Collectible card trading platform Alt raises $75M as it eyes other asset categories and preps its mobile launch

When we last checked in with Alt back in March, it had just raised $31 million for its alternative asset platform — a platform, thus far, used primarily by those looking to research, trade and securely store high-value sports cards.

Just a few months later, the company has raised a $75 million Series B from a roster of top investors and pro athletes, made big hires and is prepping to launch its mobile app, all while it starts to expand the scope of the alternative assets it covers.

While Alt’s initial focus was sports cards — a category that founder Leore Avidar knows quite well — it has recently expanded to support other types of trading cards. Poke around its exchange and you’ll already find first edition Charizards and Yu-Gi-Oh! cards in the mix with rare Kobe and autographed Kaepernick cards. In time, they’re looking to expand beyond cards and into other alternative assets.

“Our goal is to be in things from sneakers, to watches, to NFTs,” Avidar tells me, referring to sports cards as their “proof point.”

To sell a card on Alt, its condition must first be judged by one of the already well-established grading groups (PSA, BGS or SGC) then sent to Alt’s “Vault” — a light-controlled, temperature-controlled, fire-protected facility that the company casually refers to as “the Fort Knox of cards.” Once there, ownership can be instantly transferred from buyer to buyer (with Alt taking a 1.5% cut on each sale). By default, purchased cards stay in the vault; owners are free to have their cards pulled from the vault and shipped to them, but Avidar tells me that “99%” of cards stay in the vault after a transaction. They’re mostly buying these cards as investments, not to put on display. I’m also told that Alt users have stored over $70 million worth of cards in the vault so far.

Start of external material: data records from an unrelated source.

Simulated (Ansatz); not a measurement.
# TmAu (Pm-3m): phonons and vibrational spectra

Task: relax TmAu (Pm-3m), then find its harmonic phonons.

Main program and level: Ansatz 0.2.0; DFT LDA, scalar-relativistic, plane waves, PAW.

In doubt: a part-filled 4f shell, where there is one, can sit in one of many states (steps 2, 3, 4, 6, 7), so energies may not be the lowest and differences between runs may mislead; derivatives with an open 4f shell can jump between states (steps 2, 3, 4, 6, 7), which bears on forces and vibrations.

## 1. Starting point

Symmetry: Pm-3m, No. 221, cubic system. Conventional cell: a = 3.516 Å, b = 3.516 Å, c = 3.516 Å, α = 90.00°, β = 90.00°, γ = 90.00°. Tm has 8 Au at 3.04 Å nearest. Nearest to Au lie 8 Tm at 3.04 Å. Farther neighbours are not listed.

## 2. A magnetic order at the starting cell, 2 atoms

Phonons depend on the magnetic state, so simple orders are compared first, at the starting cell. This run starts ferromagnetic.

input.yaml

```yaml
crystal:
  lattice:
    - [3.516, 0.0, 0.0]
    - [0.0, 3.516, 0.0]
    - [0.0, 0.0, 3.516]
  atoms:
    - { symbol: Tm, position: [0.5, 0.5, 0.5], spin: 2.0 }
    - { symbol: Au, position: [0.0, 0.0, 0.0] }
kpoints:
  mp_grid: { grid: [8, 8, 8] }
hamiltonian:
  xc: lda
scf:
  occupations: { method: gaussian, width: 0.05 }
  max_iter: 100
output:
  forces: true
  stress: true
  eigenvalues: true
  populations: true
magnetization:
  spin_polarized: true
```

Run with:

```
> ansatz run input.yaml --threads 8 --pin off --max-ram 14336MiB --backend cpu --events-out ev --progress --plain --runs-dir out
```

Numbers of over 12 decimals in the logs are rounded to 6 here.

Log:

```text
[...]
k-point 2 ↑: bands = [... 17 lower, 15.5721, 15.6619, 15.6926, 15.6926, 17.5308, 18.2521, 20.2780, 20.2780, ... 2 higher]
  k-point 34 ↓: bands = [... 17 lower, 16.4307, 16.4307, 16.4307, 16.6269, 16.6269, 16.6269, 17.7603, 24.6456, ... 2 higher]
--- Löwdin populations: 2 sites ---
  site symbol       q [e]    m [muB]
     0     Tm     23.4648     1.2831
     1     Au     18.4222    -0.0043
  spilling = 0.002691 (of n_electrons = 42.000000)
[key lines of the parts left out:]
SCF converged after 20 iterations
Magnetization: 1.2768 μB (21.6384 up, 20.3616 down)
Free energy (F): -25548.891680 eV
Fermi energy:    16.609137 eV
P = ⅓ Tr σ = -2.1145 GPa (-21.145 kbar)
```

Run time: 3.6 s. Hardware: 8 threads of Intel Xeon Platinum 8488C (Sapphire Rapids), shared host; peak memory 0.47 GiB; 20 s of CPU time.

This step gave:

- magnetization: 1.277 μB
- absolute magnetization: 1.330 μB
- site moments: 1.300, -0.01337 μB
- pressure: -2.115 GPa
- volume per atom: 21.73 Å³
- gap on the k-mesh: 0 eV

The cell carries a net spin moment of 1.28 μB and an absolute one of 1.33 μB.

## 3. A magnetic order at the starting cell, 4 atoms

Alt shares much of the data it has on cards; its market trends page charts out which categories have proven most popular in recent weeks, and highlights the players whose cards have seen the biggest shifts in value over the last seven days. Individual listings show the prices a given card has sold for over the last year and offer up an “Alt value” — a Zestimate-style worth estimate based on all of the recent transaction data Alt has access to.

Alt’s team is growing pretty quickly, with Avidar noting that the company currently sits at around 60 employees. Notably, it recently hired Nicole Colombo, previously eBay’s GM of collectibles and trading cards, as its first president.

Next up on the company’s roadmap? Launching its mobile app. After spending its life thus far in the browser, Alt says its iOS and Android apps should launch later this month. That’s pictured up top, but here’s another picture of what it’ll look like:

Image Credits: Alt

Meanwhile, the company is quietly exploring a new source of revenue: loaning users money, with loans backed by the cards said user has stored with Alt. Avidar points out that banks generally won’t consider things like sports card collections as “real collateral”; Alt, meanwhile, has a pretty deep understanding of just how much any given card is worth from day to day — and, as the cards are in Alt’s vault, they can assume said cards aren’t going to just disappear or suddenly get damaged. Calling the program “Alt Lending“, the team notes that it’s currently in beta and only open to select users for now.

The company tells me this round was raised at a valuation of “over $325 million.” The round was led by Spearhead (a new type of fund co-created by Jeff Fagnan and Naval Ravikant. We profiled Spearhead here), and backed by Seven Seven Six, Vibe Capital, Breyer Capital, Shrug Capital, Apollo Projects (Max and Sam Altman’s firm, not our new corporate overlords of a similar name), Hyperguap, A* and a number of individual investors — including a few huge names in sports, like Tom Brady, Giannis Antetokounmpo, Alex Morgan, Candace Parker and Marlon Humphrey.